Simon says 'who is trumping who?'


The 2016 US election is nearly upon us and if it were based on social media alone, the race to the White House would have already been won. 

Research indicates that Facebook, Twitter, and Instagram are the main source for consumption of news stories with nearly two-thirds of Americans using social media as a platform for learning about politics. And one candidate, and there are no prizes for guessing who, is tapping into this with great effect. 
Donald Trump is the self-proclaimed “king” of social media in the run-up to the election. A day doesn’t seem to pass without some sort of outburst from him. These are not exclusively aimed at his opponent either, with his Twitter rage being aimed at members of his own party in recent days. Trump, though, does seem to be able to always make the conversation about him and his sometimes outlandish policy suggestions, which you could argue is clever as it generates a great deal of media exposure for little or no cost where other campaign channels, such as television advertising slots, cost a vast amount. 

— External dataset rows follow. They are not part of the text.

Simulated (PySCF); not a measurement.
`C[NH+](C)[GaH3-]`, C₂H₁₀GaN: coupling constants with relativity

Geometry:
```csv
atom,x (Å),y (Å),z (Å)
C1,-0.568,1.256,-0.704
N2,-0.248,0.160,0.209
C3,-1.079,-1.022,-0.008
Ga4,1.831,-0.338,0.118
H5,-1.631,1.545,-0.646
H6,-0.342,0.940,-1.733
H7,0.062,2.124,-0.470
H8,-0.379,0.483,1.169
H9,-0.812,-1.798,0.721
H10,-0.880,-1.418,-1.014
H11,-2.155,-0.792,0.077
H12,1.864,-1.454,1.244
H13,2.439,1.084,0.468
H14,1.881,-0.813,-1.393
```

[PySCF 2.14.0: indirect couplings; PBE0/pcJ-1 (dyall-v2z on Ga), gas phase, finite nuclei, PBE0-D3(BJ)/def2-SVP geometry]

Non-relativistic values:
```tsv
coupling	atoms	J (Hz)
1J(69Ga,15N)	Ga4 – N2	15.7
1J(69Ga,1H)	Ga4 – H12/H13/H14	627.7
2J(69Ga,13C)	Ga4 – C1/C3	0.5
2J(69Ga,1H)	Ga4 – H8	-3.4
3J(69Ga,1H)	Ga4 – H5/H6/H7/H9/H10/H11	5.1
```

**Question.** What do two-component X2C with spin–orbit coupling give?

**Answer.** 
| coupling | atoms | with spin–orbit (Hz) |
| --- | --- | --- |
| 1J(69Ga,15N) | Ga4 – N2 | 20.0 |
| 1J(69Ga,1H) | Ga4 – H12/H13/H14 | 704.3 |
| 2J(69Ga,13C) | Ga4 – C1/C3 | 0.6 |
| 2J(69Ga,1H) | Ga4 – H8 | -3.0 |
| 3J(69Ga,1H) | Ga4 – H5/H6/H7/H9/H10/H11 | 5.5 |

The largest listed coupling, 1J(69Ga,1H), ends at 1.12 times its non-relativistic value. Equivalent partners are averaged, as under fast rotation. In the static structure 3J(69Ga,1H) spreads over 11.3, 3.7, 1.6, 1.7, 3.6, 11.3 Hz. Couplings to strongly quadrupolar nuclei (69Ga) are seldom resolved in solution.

On the other side of the fence, Hillary Clinton’s campaign on social media is seemingly much more composed whilst faced with an almost impossible task. The campaign team has to juggle going on the offensive with defending the stream for the opposition whilst broadcasting the “Clinton” message and keeping users’ online attention. 
The Trump campaign seems to be, almost exclusively, set within Twitter. Given Trump’s apparent self-management of his account, you can imagine his social media team spend most of their time mopping up after him. On the other hand, the Clinton campaign seems much better focused with Facebook and Instagram pages posting regular content in both English and Spanish to reach the largest possible audience.  They have also had success on less conventional platforms such as Quora, Pinterest, and Reddit. 
Thankfully the election won’t be decided on tweeting power alone, but it will certainly shape peoples opinions on the candidates and voter turnout in certain key battlegrounds could be fuelled by it.